While one might disagree with their politics, one has to at least respect such conservatives' honesty in terms of having the courage of their convictions and fighting in the wars that they support. But this sort of conservative seems to be a dying breed today, having been replaced by a new generation of armchair neoconservatives who enthusiatically call for all-out war, so long as OTHER people and their children fight it, but certainly not them. They're too busy rallying the public at home and risking paper cuts and eye strain furiously pounding out lengthy articles and books advocating for yet more wars to have the time to actually fight in them. And, as we all know, "intellectuals" aren't meant to fight in wars. They're too delicate and important for that. We need them right here at home, putting their brains to good use, not their brawn other there.

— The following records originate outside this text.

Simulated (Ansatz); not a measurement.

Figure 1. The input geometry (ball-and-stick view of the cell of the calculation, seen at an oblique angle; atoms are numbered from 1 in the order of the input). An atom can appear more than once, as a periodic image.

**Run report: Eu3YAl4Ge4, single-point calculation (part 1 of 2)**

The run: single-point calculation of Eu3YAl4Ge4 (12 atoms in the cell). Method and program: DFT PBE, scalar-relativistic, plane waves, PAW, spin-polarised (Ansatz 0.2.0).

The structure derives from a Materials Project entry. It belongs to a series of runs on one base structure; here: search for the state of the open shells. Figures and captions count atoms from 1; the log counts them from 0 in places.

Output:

I wonder what my old professor would think of them now.
Oh, and by the way, they might want to read some Wilfred Owen, Sigfried Sassoon and Robert Graves when they get the chance, or perhaps Paul Fussell. All delicate poets and intellectuals who wouldn't be caught dead near a battlefield.
By the way, there's yet another pantywaist neocon pro-war armchair warrior who might give Freddie Kagan a run for his money in terms of intellectual dishonesty and simply looking like a pudge boy moral coward, Kirk Johnson. He's the guy behind all those stats we heard this week that claimed that sectarian violence and deaths were down since the "surge" started, even though, inconveniently, they weren't. Look him up and decide for yourselves. Or better yet:
http://inside.c-spanarchives.org:8080/cspan/cspan.csp?command=dprogram&record=200889055
and
http://inside.c-spanarchives.org:8080/cspan/Pictures/Programs/200712/200712-09-m.jpg
Fair warning: there seems to be another Kirk Johnson on the internets who, ahem, appears to have persued a somewhat different line of work, of a more, shall we say, Jeff Gannon variety.
OK folks, listen up,
I know, for a fact, that every branch of the US military keeps meticulous records on exactly how many days are spent in a combat/war/imminent danger zones. Are you kidding me? The military uses these metrics to write 'atta-boy' lines for everyone's annual performance reports...basically, these lines in these reports are stuffed with factual, and many times verry fuzzy, fact(-oids), surrounded by 'high-impact' command-approved adjectives. These same lines of prose are used to populate the narrative in soliders' various Medals that they receive from time to time. All thes performance reports, medals, and duty histories are periodically judged by promotion boards to see if the member will be granted the next higher rank (promoted) or not. The number of days in war zones also is used to compute how much 'homecoming leave/recuperative time' is granted to each deployed soldier, sailor, and marine as 'home time' away from 'the office' afer returning. The number of days in the war zone also is used to compute how much of the warrior's pay will be exempt from Federal taxation.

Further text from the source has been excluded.